Jane Fisk Mitarachi [Editor]

Jane Fisk Mitarachi [Editor]: INDUSTRIAL DESIGN. New York: Whitney Publications, Inc., Volume 3, Number 4, August 1956. Original Edition.  Side-stitched perfect bound wrappers. 154 pp.  Illustrated articles and advertisements. Multiple paper stocks. Elaborate graphic design throughout. Silver wrappers lightly worn and soiled, but a very good or better copy.

9 x 12 magazine with 154 pages and illustrated throughout and printed on different stocks, including an amazing variety of editorial content. Here is what the publishers wanted this magazine to accomplish: "A bi-monthly review of form and technique in designing for industry. Published for active industrial designers and the design executives throughout industry who are concerned with product design, development and marketing."
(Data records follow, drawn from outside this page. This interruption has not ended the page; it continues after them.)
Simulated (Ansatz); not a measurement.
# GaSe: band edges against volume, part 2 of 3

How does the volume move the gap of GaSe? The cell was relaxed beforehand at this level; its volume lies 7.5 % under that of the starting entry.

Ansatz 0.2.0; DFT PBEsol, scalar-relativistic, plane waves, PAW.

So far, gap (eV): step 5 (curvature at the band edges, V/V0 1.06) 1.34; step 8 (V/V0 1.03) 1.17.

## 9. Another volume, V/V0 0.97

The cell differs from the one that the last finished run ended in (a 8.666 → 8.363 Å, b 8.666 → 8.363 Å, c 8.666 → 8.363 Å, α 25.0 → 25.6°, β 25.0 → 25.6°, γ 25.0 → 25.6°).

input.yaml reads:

This issue of INDUSTRIAL DESIGN celebrated all the best of modern American industrial design.  Includes many examples of furniture, ceramics, housewares, appliances, automobiles, buildings,  radios, projectors, televisions, and many other objects designed for the burgeoning postwar middle class.

  • Contributor
  • Letters
  • The Aluminum Industry and Design
  • Million-dollar modelmaking: Boeing’s 707 jet interior: Design by Walter Dorwin Teague Associates
  • Russell Wright as economic diplomat
  • Designs from Abroad: London’s Design Centre: Designs by Arne Ervi and Carmella Rossini and various British manufacturers
  • ”Captive” vs. (?) “Independent” (!) Designer by George Nelson
  • The Craftsman as Designer-Producer by Don Wallance: includes sections on George Nakashima, James Prestini, Lee J. Mahsoud, and Charles Eames. The material for this article was obtained by Wallance while serving as a research consultant for the Walker Art Center and the American Craftsmen's Council of New York. Wallance espoused the "designer-craftsman" ideal in postwar America, the idea that craft should be integrated into manufacturing as a way of improving quality and functionality. Wallance offers a series of profiles, from George Nakashima and Ray and Charles Eames to James Prestini and Lee J. Mahsoud, with each presented as an exemplification of the integration of design and craft. While Wallance's ideas were not unusual -- clearly derived from the Bauhaus theories sweeping the country after the War -- he provided concrete instances of the "designer-craftsman" ideal in action.
  • Machining with Sound Waves
  • Design of Tennis and Golf Equipment
  • Power-mower: designer-engineer collaboration
  • Highlights from the Plastics Exposition: Monsanto’s famous plastic house
  • Second Conference of Design Educators
  • Color Problems: Plastics with Integral Color
  • Cars ’56: The Driver’s View
  • Design Review: Barbecues
  • Pleasure Craft
  • Technics
  • Calendar

Here is former ID editor Ralph Caplan's recounting the magazines birth:  "Fifty years ago, the publisher Charlie Whitney ran into Henry Dreyfuss. 'Henry,' he said, 'I'm about to publish a magazine for industrial designers.' 'Wonderful,' Henry replied. 'There are 14 of us.' Caplan remembered, "I.D. was not begun as a magazine for industrial designers, but as a magazine for anyone who had a stake in design and cared about it. This allowed a great deal of editorial latitude."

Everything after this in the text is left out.